By Matt Gregan, Sports Talk Philly Staff
One of the Philadelphia Phillies' major problems this season has been the lack of a consistent fifth starter in the starting rotation.
Vince Velasquez opened up the season as the team's fifth starter, going 1-2 with a 3.99 ERA in six starts before he went on the injured list with a right forearm strain. He has the best stuff on the mound of any of the potential candidates for the fifth starter's spot, although it is well documented that he struggles with keeping his pitch count low and going deep into games.
Velasquez's performance on the mound in this six start stretch was not bad, but he once again struggled to go deep into games. He averaged just under five innings per start.
When Velasquez came back from the injured list in late May, he found that he had lost his spot in the starting rotation. He was not pleased with his new role coming out of the bullpen, where he has been at for the most part since coming back from injury.
The Phillies, in the midst of a five-game losing streak and an overall terrible month of June, decided to have Velasquez start Saturday's game against the Marlins. He was in the midst of one of his best starts of the season, allowing only one hit (a home run by JT Riddle) and one run through five innings of work. The Marlins were presenting no trouble to Velasquez, who was only at 57 pitches heading into the sixth inning. However, the Phillies made the curious decision to take him out of the game after the fifth inning.

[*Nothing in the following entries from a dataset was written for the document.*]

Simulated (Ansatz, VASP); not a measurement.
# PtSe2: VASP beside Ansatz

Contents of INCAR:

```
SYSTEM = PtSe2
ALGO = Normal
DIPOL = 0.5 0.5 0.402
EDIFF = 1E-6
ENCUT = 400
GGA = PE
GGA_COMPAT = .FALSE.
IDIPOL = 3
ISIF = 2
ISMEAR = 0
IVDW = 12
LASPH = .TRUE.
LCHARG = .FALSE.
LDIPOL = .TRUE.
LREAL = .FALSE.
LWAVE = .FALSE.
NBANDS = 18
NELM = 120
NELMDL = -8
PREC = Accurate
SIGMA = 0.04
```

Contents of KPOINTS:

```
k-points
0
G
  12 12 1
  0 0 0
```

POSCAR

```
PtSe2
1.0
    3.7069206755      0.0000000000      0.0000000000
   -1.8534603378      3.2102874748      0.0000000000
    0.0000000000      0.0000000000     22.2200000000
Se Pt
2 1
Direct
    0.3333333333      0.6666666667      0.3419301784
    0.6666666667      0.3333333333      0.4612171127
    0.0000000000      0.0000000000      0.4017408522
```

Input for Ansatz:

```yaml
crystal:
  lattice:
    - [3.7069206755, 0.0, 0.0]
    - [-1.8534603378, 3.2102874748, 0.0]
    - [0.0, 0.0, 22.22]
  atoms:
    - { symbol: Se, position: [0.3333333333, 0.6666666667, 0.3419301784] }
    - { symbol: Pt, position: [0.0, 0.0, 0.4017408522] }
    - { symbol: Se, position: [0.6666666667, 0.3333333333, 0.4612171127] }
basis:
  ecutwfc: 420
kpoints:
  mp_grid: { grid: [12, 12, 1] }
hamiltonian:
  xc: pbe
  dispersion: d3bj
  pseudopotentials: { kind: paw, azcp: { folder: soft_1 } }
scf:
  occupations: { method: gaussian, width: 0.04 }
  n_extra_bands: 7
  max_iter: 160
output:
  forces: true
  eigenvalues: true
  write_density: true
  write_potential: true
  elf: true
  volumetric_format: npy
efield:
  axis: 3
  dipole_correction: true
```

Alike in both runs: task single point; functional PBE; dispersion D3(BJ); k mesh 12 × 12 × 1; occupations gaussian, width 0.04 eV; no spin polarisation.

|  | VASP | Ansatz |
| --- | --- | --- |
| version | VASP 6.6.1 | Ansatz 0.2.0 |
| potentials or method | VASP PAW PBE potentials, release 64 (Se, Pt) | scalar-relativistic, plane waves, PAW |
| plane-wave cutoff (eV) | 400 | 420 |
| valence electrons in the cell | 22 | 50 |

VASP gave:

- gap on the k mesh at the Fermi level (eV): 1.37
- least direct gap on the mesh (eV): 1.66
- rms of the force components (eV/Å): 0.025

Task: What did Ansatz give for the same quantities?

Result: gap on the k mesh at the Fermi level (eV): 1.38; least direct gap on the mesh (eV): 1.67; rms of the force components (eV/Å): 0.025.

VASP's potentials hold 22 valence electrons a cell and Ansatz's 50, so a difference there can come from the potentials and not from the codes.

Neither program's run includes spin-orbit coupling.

"I think that was about it," Kapler said, via NBC Sports Philadelphia's Phillies postgame show, to reporters after Saturday's game against the Marlins. "I don't think that it would have been fair to Vince, his long-term prospects, to push him past five innings of work."
We all know what happened after Velasquez was taken out of the game, the bullpen imploded and the Phillies' losing streak was extended to six games (see story).
There are two possible takeaways from Saturday's game, specifically surrounding having Velasquez be the starting pitcher. First, the decision to have Velasquez make another spot start shows a combination of a lack of suitable options in the starting rotation for the Phillies and a small showing of confidence in his abilities on the mound. In his previous start (a loss to the Atlanta Braves on June 16), Velasquez struggled and failed to make it through three innings. He was hit hard by a potent Atlanta lineup, giving up four runs on four hits in two and a third innings while receiving the loss. The fact that Kapler put him back out there the next time through the rotation should boost both Velasquez's confidence and his chances at grabbing back the fifth spot in the rotation.
"We expressed to him prior to the game that we wanted him to seize control of his spot in the rotation and I think he took a pretty large step in that direction today," Kapler said. "What he did was just right and was probably pushing just to the limit of what was safe right there."
With Velasquez's start against the Marlins resulting in a "pretty large step" towards him grabbing hold of the final spot in the rotation, it looks likely that he will once again be on the mound the next time through the rotation. However, the same concerns that had led the Phillies to attempt to move Velasquez to the bullpen still exist. All the team can hope for is that he is able to build off of perhaps the best start of his season.